Opposition lays siege to Cowen on first day back
THE economic and banking crisis dominated the return of the Dail yesterday with the Taoiseach standing accused of "crushing the spirit" of the country.
Taoiseach Brian Cowen faced a grilling from opposition parties on his Anglo Irish Bank decisions and job creation policies, as the Dail returned after its summer recess of 12 weeks.
Fine Gael leader Enda Kenny claimed there was now "despair, confusion and fear" among the public because of the uncertainty surrounding government action.
The bank bailout was the "most catastrophic" decision in the history of the country, Mr Kenny claimed.
Wading in, Labour leader Eamon Gilmore said an average of 320 jobs had been lost every day since Mr Cowen had become Taoiseach.
But the Taoiseach insisted that 300,000 jobs could be created over the next five years and pledged to unveil the final cost of the bailed-out Anglo Irish Bank today. He strongly hinted the final bill could come to somewhere in the region of €30bn, which would result in an additional annual interest payment on the national debt of €1.5bn.
Mr Cowen, who has endured a difficult few weeks following his infamous 'Morning Ireland' interview, also hit out at what he called the "populist games" being played by the Labour Party in order to win votes.
With Labour again opposing the banking guarantee last night, Mr Cowen claimed they were "winning out there" with stances that failed to recognise that the banks needed to be fixed in order to achieve economic growth.
"You'll (Mr Gilmore) get plenty of kudos for it. . . playing the old game and hoping you'll get a few votes out of it," Mr Cowen said.

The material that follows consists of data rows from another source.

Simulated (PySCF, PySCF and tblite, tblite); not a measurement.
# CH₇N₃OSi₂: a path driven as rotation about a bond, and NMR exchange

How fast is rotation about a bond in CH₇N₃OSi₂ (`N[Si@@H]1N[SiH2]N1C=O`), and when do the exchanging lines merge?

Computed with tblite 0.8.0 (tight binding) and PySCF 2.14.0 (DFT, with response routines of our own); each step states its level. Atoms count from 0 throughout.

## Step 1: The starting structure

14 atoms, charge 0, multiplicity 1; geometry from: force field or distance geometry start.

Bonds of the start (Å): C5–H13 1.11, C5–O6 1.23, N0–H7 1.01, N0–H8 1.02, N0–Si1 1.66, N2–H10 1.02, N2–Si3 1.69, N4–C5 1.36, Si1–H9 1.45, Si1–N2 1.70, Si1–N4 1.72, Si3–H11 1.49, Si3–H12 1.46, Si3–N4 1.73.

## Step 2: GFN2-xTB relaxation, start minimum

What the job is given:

Setting the tone for what is expected to be a tough and unpredictable Dail term, the opposition parties launched a blistering attack on the Government's record.
"There is despair, confusion and fear as a result of the uncertainty surrounding government action," Mr Kenny claimed.
He accused the Taoiseach of implementing policies that had "crushed the spirit of many of the people".
But Mr Cowen accused Fine Gael and Labour of an "exaggerated portrayal" of the state of the economy, which didn't help the spirit of the country.